Mr. Boevé first started working as an informant for the
Dutch secret service, then known as the BVD, in the late
1950s and started using a fake name. Invited to Moscow for
a youth festival in 1957, he attended a reception hosted by
Nikita Khrushchev and briefed Dutch intelligence.

Mr. Hoekstra, a former head of counterintelligence against
Soviet-bloc countries and author of the recent book, says
Mr. Boevé's recruitment wasn't at first seen as a big deal,
but, rather, as part of routine tracking of local
Communists.

Shortly after the Moscow festival, however, Mr. Boevé got
an invitation to China, then still aligned with the Soviet
Union. While in China, he kept hearing Chinese officials
curse Moscow, which had just cut funding to Beijing. The
move marked the start of the Sino-Soviet split -- and of
Mr. Boevé's role as an unlikely prize agent.

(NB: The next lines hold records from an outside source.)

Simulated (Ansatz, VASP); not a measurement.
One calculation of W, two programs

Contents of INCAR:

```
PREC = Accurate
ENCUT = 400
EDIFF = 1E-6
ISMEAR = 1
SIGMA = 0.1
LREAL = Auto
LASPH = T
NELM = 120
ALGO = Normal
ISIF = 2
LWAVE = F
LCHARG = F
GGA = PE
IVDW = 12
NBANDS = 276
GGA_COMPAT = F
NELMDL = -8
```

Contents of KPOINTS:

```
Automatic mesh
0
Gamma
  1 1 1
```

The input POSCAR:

Desperate for allies against Moscow, China searched out
Communists in Europe and elsewhere. Mr. Boevé, encouraged
by the BVD, offered his services. He visited China in the
early 1960s for a six-week course on Mao Tse-tung Thought.
He says he got good at mimicking Chinese propaganda. The
main difficulty, he says, was keeping up with the wild
zigzags of Chinese politics: his hosts kept getting purged.

Chinese diplomats in Holland invited the man they knew as
Chris Petersen to their mission in The Hague and gave money
to help finance a Maoist newspaper secretly edited by the
BVD. The result was De Kommunist. Mr. Hoekstra, the former
spy and now a business consultant, says he once wrote a
screed against the Dutch government. "As a civil servant,
it was very satisfying," he says.

After a year, De Kommunist announced with fanfare in 1969
the foundation of the Marxist-Leninist Party of the
Netherlands. "In order to limit as far as possible the
danger of penetration by enemy elements," it explained,
"the MLPN organization shall be based largely on the cell
system, obliging all members to the greatest possible
secrecy."

For the next decade, the fake party helped the Dutch secret
police divide Holland's legitimate Communist movement, keep
tabs on Maoist groups and gain access to China's elite.
"Petersen" issued regular communiques -- all drafted by the
BVD -- denouncing real Communists as sellouts and urging
voters to reject them.

Mr. Hoekstra, the former intelligence officer, said the
facade of Maoist fervor did sometimes wobble. On one
occasion, he says, "Petersen" started talking in public
about how to take advantage of tax deductions, not
something a Maoist is supposed to worry about. He says
there was concern the Chinese might smell a rat, but that
faded. The Dutch, he says, had the Chinese embassy bugged
and heard diplomats singing "Petersen's" praises. "We could
hear everything," says Mr. Hoekstra.

By the 1980s, purges and ideological U-turns had exhausted
most Maoists in Europe, and the BVD began to lose interest
in the ruse. China was no longer an enemy but a big trading
partner. De Kommunist shut down. The MLPN fizzled.

Mr. Boevé, though, kept going. In 1989, when troops shot
dead hundreds of protesters around Tiananmen Square, he
issued a statement praising the resolve of the Communist
Party in restoring order. Shortly afterward, he was back in
Beijing, hailing the party and its leaders.

In a small apartment crowded with an electric organ and
piles of books, Mr. Boevé rustles through plastic shopping
bags full of yellowing MLPN tracts and other mementos. One
is a copy of a photograph of himself meeting Enver Hoxha,
Albania's Communist dictator from 1944 until his death in
1985.

Advancing age has finally slowed Mr. Boevé down. He walks
with a cane and can't climb stairs. His involvement with
China is limited to visits to a local Chinese restaurant.
He draws giggles by humming the "East is Red," a Maoist
anthem. "It's a very nice tune," he says.

His political horizons have shrunk to Zandvoort. He sits 
on the local council and lobbies for better housing for 
the elderly. He has even set up yet another party: It
represents old people. It doesn't have many members, 
but, says Mr. Boevé, "This time they are all real."